Amy Klobuchar’s Caucus-Day in Iowa Visit Pays Off

JOHNSTON, Iowa — For weeks undecided Iowans have been saying that they may make their decision based on the last candidate they see in person. On Monday night, that sentiment paid off for Senator Amy Klobuchar of Minnesota at Johnston Middle School.

The senator was a surprise guest at the Johnston 2 precinct, popping in just after the caucus began to make one final pitch to the more than 350 attendees.

“The most important thing is that we win in the general election,” she said, adding that if she was the nominee, the party would rebuild the “blue wall” that President Trump had cracked in Michigan, Pennsylvania and Wisconsin in 2016. “We’ll make Donald Trump pay for it,” she added.

While the final results were unclear, there was no shortage of drama inside the middle school gymnasium, where each of the campaigns staked out room on the yellow bleachers. A handful of undecided Democrats were swarmed by the precinct captains of the most competitive campaigns, who were charged with lobbying people to back their candidate.

Ms. Klobuchar came here because Johnston is a Des Moines suburb that flipped from Republican to Democratic in 2018. It is filled with the sort of moderate Democrats and Republicans she is banking on to support her. Joseph R. Biden Jr., the former vice president, was also counting on support from those same Democrats, but the results of the first alignment were disappointing for him.

“I wish there was a way to tell who is undecided,” said Gregory Davis, a retired Lutheran minister who served as Ms. Klobuchar’s precinct captain.

As caucusgoers trickled in, the most organized campaigns scurried to track who was showing up. Rhonda Gooding and Lara McAdams, the precinct captains for Senator Elizabeth Warren of Massachusetts and Pete Buttigieg, the former mayor of South Bend, Ind., combed through their lists and called supporters who they had not seen.

Over in the section reserved for Biden supporters, the precinct captain Penny Schempp began to get nervous. She had far less than 15 percent of the room, meaning that without an infusion of Biden supporters he would not reach viability — forcing his group to make their second choice.

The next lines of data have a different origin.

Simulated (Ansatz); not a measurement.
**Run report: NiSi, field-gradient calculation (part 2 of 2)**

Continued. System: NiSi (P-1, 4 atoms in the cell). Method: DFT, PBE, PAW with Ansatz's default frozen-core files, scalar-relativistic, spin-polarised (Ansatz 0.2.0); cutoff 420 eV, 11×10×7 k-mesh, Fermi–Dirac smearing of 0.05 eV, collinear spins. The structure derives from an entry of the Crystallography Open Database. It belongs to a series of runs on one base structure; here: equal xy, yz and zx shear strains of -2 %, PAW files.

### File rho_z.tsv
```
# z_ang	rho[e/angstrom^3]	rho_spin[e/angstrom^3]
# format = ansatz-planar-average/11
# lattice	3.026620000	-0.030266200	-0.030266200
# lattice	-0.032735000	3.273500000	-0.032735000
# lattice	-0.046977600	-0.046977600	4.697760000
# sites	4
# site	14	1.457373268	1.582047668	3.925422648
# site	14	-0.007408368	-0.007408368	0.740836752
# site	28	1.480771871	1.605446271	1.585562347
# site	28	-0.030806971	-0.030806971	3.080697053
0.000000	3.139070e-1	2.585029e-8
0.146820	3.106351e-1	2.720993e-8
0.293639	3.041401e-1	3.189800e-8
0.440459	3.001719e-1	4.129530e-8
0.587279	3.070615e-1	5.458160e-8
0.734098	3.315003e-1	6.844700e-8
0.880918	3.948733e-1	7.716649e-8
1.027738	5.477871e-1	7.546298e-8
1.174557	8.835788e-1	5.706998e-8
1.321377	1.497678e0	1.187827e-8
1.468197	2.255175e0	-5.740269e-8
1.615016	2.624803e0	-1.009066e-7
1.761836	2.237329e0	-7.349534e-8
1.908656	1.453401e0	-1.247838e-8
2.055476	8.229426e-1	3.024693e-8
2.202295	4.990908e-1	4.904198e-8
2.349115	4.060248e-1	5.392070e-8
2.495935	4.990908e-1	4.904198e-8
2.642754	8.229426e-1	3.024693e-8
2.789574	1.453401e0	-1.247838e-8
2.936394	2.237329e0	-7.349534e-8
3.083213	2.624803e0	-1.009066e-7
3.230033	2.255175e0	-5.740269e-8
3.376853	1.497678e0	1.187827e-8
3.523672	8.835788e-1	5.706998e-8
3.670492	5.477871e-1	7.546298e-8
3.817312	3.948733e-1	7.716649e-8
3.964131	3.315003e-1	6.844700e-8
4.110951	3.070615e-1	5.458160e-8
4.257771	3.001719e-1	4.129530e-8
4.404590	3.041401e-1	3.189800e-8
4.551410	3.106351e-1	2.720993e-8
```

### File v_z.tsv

As Ms. Schempp fretted, a supporter of Andrew Yang, an entrepreneur, came by to lobby her to switch to the rookie candidate.

“I just need to have someone with experience in government,” Ms. Schempp said. The Yang supporter replied that Mr. Biden was responsible for the impeachment inquiry into Mr. Trump.

“He shouldn’t have gotten his son that job for $50,000 per month,” the Yang supporter, who declined to give her name, added. But her argument fell flat.

The first alignment results were indeed bad for Mr. Biden here. With 37 supporters, he fell far short of the 54 caucusgoers required to reach the 15 percent threshold.

Senator Bernie Sanders of Vermont won the first alignment with 76 supporters, followed by Ms. Klobuchar with 75. Mr. Buttigieg had 70 and Ms. Warren 59.

Mr. Yang, who had 33, and the billionaire Tom Steyer and Representative Tulsi Gabbard of Hawaii, who had four each, also failed to reach viability.

Then came the realignment, a frenetic 15-minute period that saw the viable candidates’ supporters swarm like vultures into the sections reserved for Biden and Yang supporters.

But not everybody picked a second choice. About half of the Yang group walked out. Some Biden backers did, too.

Melanie Weatherall, a 50-year-old nurse who wore a blue sequined dress with BIDEN in sparkly letters across the back, refused to realign to another candidate when he was not viable.

“Nobody else can beat Trump,” she said. “They said we should go to Amy, but what is the point? They’re going to mess it up when they can’t beat Trump.”

In the end, Ms. Klobuchar picked up the vast majority of Biden supporters here — adding 31 to her total in the realignment. Her new supporters included Ms. Schempp, the Biden precinct captain, and Greg McCabe, a 76-year-old retiree who said Ms. Klobuchar was his second choice all along.

“I like Amy’s integrity,” he said. “I only backed Biden because I thought he would be better at foreign relations.”

Ms. Klobuchar’s 106 supporters were more than enough to win the precinct. Mr. Sanders, who had the most after the first alignment, placed second with 83, followed by Mr. Buttigieg with 81 and Ms. Warren, who did not win any new supporters in the realignment. She finished with 59.

A few hours later, Ms. Klobuchar appeared at the Des Moines Marriott before supporters. There were no caucus results to be celebrated, or explained, or mourned, given the state party’s problems with reporting the data. Instead, like several other presidential candidates, she couched her Iowa finish as a surprise.

“We know one thing — we are punching above our weight,” Ms. Klobuchar said. “Somehow, some way, I’m going to get on a plane tonight to New Hampshire, and we are bringing this to New Hampshire.”